Live The Dream
Wiiija / Beggars Banquet
By: Eric G.
If Fatboy Slim hadn’t already cornered the market on stoopid beats and funky samples, Sgt. Rock might be sitting on a commercial goldmine, but, as it turns out, he’s about two years too late. This type of techno party jam funk had long since lost its appeal by the time that “skankin’” Nike ad had aired for the millionth time. I understand the theory of repetition in music- make it sink in so that it’s remembered easily- but Sgt. Rock rides the same lame-ass beats and samples until you’re willing to do anything to make it all stop. Remember what commercial techno sounded like in the late eighties/early nineties? Divas moaning over thin, forgettable keyboard samples and cheesy beats? Evidently, Sgt. Rock has a soft spot for C&C Music Factory and Technotronic.
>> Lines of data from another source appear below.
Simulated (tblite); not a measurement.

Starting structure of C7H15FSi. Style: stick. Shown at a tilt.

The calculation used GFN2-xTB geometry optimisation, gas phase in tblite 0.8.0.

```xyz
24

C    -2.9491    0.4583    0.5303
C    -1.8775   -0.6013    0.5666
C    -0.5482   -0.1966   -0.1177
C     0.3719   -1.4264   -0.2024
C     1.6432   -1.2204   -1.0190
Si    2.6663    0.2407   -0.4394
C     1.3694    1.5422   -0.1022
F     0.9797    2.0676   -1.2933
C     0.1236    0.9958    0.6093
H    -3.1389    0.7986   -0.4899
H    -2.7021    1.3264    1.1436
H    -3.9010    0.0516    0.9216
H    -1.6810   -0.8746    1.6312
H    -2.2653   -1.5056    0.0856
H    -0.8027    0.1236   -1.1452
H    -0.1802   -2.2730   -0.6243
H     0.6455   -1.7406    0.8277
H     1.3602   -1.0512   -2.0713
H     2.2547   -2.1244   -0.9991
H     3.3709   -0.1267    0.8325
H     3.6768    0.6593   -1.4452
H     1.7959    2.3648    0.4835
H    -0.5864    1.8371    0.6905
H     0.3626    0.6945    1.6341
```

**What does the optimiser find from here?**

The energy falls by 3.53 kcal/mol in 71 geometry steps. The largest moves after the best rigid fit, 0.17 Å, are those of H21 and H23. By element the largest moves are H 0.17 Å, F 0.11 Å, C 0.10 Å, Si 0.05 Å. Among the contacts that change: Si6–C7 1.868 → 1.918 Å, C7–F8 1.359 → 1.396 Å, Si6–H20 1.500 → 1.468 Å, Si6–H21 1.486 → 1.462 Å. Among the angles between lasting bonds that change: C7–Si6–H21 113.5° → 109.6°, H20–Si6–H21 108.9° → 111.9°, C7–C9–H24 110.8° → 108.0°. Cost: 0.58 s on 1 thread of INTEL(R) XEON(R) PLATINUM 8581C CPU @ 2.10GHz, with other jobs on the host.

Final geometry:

There is no question that Sgt. Rock designed his music for a party atmosphere, but his blatant plea for acceptance from the suits who decide which songs go on the next teen flick soundtrack is almost sad. He makes Fatboy Slim look like an underground God. “Rock The Biscuit” is a prime example of pointless indulgence. It’s so calculatedly light-hearted and “fun” that it’s the musical equivalent of sucking on a bottle of syrup. I could almost even live with the “dope” song titles like “Yeah Word Party” and Deeper ‘N’ Deffer” if the music didn’t sound like pale, watered down Parliament Funkadelic through the eyes of a very white DJ.